Tuesday , 28, June 2016 Leave a comment

The case of the Vexatious litigant in the Federal Court decision of National Australia Bank Ltd v Garrett [2016] FCA 714 in which the Court stepped in to invalidate and restrain an improper registration on the PPSR.



An undischarged bankrupt, and serial vexatious litigant, registered a financing statement on the Personal Property Securities Register (PPSR) claiming a security interest over all the property of the Bank. The security interest was said to arise from a charge granted by the Bank to secure an undertaking as to damages provided by the Bank in an earlier proceeding, even though the Bank was never required to provide security in support of that undertaking.

The Bank served an amendment demand on the bankrupt requiring him to submit a financing change statement to remove the registration of the security interest from the PPSR. The bankrupt refused and, instead, purported to appoint himself as the managing controller of the Bank in respect of all of its property the subject of the purported security interest.

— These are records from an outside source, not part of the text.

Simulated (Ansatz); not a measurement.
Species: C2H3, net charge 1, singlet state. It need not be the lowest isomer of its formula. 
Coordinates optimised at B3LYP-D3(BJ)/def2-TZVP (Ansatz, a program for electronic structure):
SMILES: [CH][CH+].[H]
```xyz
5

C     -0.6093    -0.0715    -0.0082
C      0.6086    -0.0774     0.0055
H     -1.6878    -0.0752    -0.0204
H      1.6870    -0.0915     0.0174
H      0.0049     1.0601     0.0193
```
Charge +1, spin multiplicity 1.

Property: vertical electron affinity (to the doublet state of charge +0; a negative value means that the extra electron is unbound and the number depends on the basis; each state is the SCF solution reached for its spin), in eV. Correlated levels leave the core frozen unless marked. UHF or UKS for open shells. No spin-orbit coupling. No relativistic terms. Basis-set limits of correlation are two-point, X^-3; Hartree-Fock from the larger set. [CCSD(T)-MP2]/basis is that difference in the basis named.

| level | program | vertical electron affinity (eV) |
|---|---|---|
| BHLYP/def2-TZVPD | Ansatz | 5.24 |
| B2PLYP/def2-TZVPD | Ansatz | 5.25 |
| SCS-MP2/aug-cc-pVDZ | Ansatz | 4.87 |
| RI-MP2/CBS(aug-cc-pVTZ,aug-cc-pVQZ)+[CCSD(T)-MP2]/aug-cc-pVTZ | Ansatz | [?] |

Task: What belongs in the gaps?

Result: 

The Bank brought an application seeking orders, amongst other things:

  • That the registration of the purported security interest be removed from the PPSR;
  • For an injunction restraining the bankrupt from registering any further financing statements on the PPSR in respect of any purported security interests in the property of the Bank; and
  • For a declaration that the purported appointment of the trustee as ‘managing controller’ of the Bank was invalid.

The bankrupt attempted to file, and in some cases did file, a “plethora” of what he described as “interlocutory applications”, affidavits and submissions running to thousands of pages.


In making the orders sought by the Bank, Beach J held that apart from the fact that the bankrupt had no standing to pursue any claims in relation to the purported security interest (as any right, if any, had vested in his trustee in bankruptcy):

  • Under the Personal Property Securities Act (PPSA), a security interest is defined as being an interest in personal property provided for by a transaction that secures payment or performance of an obligation.
  • The word ‘transaction’ indicates that in relation to security interests, the PPSA is concerned with consensual arrangements.
  • The PPSA specifically excludes a lien, charge, or any other interest in personal property, that is created, arises or is provided for by operation of the general law. Accordingly, a security interest based on obtaining equitable relief from a court does not arise from any consensual transaction and is not a security interest for the purposes of the PPSA.
  • For that reason, an undertaking as to damages cannot be a security interest for the purposes of the PPSA and cannot be registrable.
  • The Court has jurisdiction to restrain a person from registering a security interest in another person’s personal property where the first person is found to have no such security interest.
  • The PPSA provides that a person must not apply to register a financing statement unless they believe on reasonable grounds that the person described as the secured party is, or will become, a secured party in relation to the secured property.


This decision represents one of only a handful of occasions where the Court has been asked to resolve a dispute as to the validity of a PPSR registration.  Even though the facts of the case are at the extreme end of the spectrum, the decision demonstrates the Court’s willingness to step in and prevent abuses of the registration process.